Building with R and Shiny

This was my third try at building web/R/applications using Shiny.

Here are some other examples:

Basic plotting with ggplot2

Principal Components Analysis ( I suggest loading a simple .csv with headers)

It has definitely gotten easier building UIs and deploying them to the web using the excellent Rstudio and Shiny tools. Unfortunately this leaves me more time to be confused by “server side” issues.
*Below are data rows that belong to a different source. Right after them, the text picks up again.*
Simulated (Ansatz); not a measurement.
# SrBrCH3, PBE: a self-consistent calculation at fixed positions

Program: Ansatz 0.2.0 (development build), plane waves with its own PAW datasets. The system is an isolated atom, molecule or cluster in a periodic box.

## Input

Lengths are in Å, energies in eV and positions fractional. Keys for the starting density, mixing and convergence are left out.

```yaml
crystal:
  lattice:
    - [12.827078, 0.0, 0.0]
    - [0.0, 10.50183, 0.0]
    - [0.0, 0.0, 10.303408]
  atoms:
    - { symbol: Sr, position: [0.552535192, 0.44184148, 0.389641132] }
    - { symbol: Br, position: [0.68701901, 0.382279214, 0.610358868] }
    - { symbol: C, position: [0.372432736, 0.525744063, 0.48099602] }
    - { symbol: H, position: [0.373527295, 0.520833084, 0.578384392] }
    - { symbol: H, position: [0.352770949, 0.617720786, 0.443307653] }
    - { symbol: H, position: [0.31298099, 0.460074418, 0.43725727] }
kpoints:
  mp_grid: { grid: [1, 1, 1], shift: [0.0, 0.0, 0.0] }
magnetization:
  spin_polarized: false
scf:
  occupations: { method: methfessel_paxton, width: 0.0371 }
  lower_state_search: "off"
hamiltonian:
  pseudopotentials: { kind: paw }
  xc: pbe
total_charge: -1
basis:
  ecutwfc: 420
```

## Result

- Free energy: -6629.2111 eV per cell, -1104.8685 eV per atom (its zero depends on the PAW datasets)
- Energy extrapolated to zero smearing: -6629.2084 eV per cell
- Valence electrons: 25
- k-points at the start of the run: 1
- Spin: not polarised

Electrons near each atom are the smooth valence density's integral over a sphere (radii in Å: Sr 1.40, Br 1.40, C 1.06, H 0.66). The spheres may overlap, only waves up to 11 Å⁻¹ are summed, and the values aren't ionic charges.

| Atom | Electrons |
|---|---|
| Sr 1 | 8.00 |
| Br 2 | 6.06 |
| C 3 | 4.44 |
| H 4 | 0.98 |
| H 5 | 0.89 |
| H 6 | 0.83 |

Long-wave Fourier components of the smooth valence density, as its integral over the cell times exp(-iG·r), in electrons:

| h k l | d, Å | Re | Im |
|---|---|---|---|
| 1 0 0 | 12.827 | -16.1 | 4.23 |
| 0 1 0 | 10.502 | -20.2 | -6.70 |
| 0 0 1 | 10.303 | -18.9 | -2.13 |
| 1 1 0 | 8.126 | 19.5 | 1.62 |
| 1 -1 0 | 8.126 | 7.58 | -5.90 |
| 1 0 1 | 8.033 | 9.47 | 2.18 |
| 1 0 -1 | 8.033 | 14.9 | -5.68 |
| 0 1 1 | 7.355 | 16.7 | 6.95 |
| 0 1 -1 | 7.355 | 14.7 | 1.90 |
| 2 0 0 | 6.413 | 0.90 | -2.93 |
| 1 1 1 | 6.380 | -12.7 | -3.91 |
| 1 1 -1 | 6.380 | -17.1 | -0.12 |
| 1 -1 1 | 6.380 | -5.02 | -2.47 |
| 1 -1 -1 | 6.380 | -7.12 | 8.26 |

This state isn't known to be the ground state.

My over all thoughts (so far) :

  • I have a lot to learn and the possibilities are immense
  • when things work as expected it is a stupendous joy! (thank you to Shiny, R and everyone who helped!)
  • when tracking down unexpected behavior I found it helpful to print app state at different levels to the browser using some simple mechanism like for instance:
#partial example

server.R
####
#create reactive objects to to "listen" for changes in states or R objects of interests
ui.opts$data<-reactive({
 tmp.data<-get(input$data)
 ui.opts$data<-tmp.data # either or
 tmp.data # may not be necessary
 })

#prepare to print objects/info to browser
output$any.name <- renderPrint({
tmp<-list()
tmp$data<-ui.opts$data()
tmp$match.dim<-match.dim
tmp$class.factor<-class.factor
tmp$dimnames<-dimnames(tmp.data)
str(tmp)
})

ui.r
####
#show/print info
mainPanel(
 verbatimTextOutput("any.name")

)

Over all two thumbs up.